Unfolding NJ RAT 0.7NC & 0.6.4

| NJRAT Malware analysis

Executive Summary

This version {0.7NC} of NJRat was first seen on 17 August 2023 with the name utah-Robert-magazine- speaker. It was delivered by email using phishing. Red Packet Security defines NJRat as a type of remote access trojan (RAT). This malicious software can do a range of things, like recording keystrokes, accessing the victim’s camera, stealing saved login information from web browsers, creating a way for attackers to control the victim’s computer from a remote location, transferring files to and from the victim’s computer, seeing what’s on the victim’s screen, making changes to files, processes, and the Windows registry, and even allowing the attacker to update, remove, restart, close, disconnect, or change the name of their attack campaign.

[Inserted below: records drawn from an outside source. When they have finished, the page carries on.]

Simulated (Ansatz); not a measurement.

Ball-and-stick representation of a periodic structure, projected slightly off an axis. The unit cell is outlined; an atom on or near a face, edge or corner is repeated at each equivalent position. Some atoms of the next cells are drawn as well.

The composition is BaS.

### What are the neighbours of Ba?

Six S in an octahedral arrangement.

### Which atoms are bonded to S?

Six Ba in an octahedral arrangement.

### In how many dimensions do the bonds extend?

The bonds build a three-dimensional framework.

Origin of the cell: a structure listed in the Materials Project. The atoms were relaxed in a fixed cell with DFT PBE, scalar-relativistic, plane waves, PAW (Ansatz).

This analysis comprises two samples labeled as NJ RAT 0.7NC and 0.6.4. The 0.7NC variant introduces a novel method for evading analysis, while 0.6.4 is responsible for managing all other malicious activities.

High-Level Technical Summary

NJRAT is a sophisticated malware that operates in two primary stages. The initial stage involves phishing and obfuscation tactics. In August 2023, security experts first encountered malware, which was distributed via email in the form of a malicious and highly obfuscated VBS (Visual Basic Script) file embedded in documents.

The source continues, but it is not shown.